Also side question, centos7 has no issues but both alma and ubi-8 fails to connect to display on anything thats not host network (i.e. --net=host), im.using the container with host network right now, is that insecure? I already passed XAUTHORITY, DISPLAY, XDG_RUNTIME_DIR and the x11 socket in tmp folder as well (centos 7 works fine in this regard).
Basically Im using docker to have access to rhel libraries for certain applications and I am using nvidia runtime for cuda support and hardware acceleration. I am using docker ce version, not moby-engine.
Unfortunately I mosty work with Debian based systems so I have less experience with Centos and Fedora. As I mentioned I would not do anything in a container that tries to change any kernel parameter or module for the container only, since you have only one kernel. You can use a container to to run a script that can change the parameters for the host.
I don’t know why only some distributions break your selinux on the host. Maybe because different distributions have different libraries sending different syscalls to the kernel.
For example you can run systemd in a container but running systemd inside a container can break the GUI on your host if that containerized systemd is not configured properly for containers. Systemd is also very close to the kernel as it is the first process on top of it.
If you need help to configure SELinux properly, I am afraid you need to wait for someone else.

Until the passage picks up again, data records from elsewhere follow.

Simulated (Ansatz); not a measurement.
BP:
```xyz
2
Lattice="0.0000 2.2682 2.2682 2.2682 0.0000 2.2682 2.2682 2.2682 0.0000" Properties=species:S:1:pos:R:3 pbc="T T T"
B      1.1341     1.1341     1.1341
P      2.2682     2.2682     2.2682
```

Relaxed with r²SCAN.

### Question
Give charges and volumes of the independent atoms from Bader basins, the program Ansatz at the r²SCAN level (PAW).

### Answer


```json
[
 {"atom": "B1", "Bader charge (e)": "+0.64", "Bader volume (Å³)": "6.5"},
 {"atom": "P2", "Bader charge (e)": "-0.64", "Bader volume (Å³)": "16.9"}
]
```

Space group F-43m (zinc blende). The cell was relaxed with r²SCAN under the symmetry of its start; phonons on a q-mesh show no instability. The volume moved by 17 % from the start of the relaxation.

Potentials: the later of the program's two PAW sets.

Is running any pocess on your host is insecure? If you just share the network namespace between the host and the container that allows the process to listen on the host’s ip addresses. If you know what ports the app is listening on, you can configure a firewall if you need to. It depends on what the application is, what is it for and what your infrastucture is.
I guess X11 can be configured differently on different distributions but I rarely need to configure it in containers, although I have done it, but I don’t remember what I have done exactly. If you need help with that, I think it would be better to open a new topic and leave a link here so that conversation would not be lost in SELinux-related topic and someone emay notice the title of the topic and helps you faster.